Good commit messages provide invaluable context when one is attempting to understand the thought process leading to decisions that they may not, at this moment understand, i.e. when debugging a hard to trace error in code written months or even years ago. To this end, we follow the Seven Rules of a Good Commit Message.

  1. Separate subject from body with a blank line
  2. Limit the subject line to 50 characters
  3. Capitalize the subject line
  4. Do not end the subject line with a period
  5. Use the imperative mood in the subject line
  6. Wrap the body at 72 characters
  7. Use the body to explain what and why vs. how

Additionally, we add one rule not part of that list, but we have found makes things clearer for everybody.
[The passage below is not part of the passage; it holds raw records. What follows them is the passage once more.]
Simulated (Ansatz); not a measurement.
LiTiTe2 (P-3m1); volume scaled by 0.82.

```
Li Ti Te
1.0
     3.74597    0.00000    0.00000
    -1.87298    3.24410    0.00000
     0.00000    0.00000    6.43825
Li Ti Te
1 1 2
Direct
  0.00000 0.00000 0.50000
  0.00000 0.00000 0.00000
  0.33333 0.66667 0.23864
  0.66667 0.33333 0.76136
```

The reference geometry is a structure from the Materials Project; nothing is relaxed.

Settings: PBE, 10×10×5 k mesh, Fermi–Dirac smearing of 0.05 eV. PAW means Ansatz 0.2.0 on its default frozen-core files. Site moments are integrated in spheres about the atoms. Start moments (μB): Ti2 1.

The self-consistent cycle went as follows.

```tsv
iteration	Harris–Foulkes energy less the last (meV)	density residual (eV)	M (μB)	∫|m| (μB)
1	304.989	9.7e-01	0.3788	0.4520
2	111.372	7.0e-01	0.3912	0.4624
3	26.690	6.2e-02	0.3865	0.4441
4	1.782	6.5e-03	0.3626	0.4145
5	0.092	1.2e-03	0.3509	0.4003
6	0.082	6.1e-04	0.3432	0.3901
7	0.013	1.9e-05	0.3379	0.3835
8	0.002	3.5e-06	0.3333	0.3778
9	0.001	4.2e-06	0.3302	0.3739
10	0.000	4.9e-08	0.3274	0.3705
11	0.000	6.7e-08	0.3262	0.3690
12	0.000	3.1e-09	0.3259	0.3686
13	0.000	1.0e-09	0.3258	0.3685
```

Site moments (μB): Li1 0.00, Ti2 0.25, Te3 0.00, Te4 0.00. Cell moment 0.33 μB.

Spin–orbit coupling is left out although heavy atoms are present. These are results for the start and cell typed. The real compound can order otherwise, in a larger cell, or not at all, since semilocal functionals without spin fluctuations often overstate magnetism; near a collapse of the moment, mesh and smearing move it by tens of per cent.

  1. Write at least two paragraphs in your body.
    • Even if you can’t think of anything you think is helpful. Give yourself at least ten minutes before you decide you can’t share any context.
    • If you truly can’t think of anything good to write then just write why you don’t think there’s any meaningful context to share. Despite what you may think now, that is actually better than nothing to a future reader. Something obvious to you now is not guaranteed to be obvious later.
    • Going through the motions of always writing something even for “obvious” changes guards against the pattern of “obvious” unexplained changes growing over time.
    • Incomplete and imperfect documentation is better than missing documentation.

For an example of what that would look like, we have copied the example commit from the link.

Summarize changes in around 50 characters or less

More detailed explanatory text, if necessary. Wrap it to about 72
characters or so. In some contexts, the first line is treated as the
subject of the commit and the rest of the text as the body. The
blank line separating the summary from the body is critical (unless
you omit the body entirely); various tools like `log`, `shortlog`
and `rebase` can get confused if you run the two together.

Explain the problem that this commit is solving. Focus on why you
are making this change as opposed to how (the code explains that).
Are there side effects or other unintuitive consequences of this
change? Here's the place to explain them.

Further paragraphs come after blank lines.

 - Bullet points are okay, too

 - Typically a hyphen or asterisk is used for the bullet, preceded
   by a single space, with blank lines in between, but conventions
   vary here

If there is a Pivotal ticket for this change, reference it like this:

[#123456789]
OR
[Delivers #123456789]
OR
[Finishes #123456789]

The link goes over every item in detail, in addition to providing more articles for further context and explanation.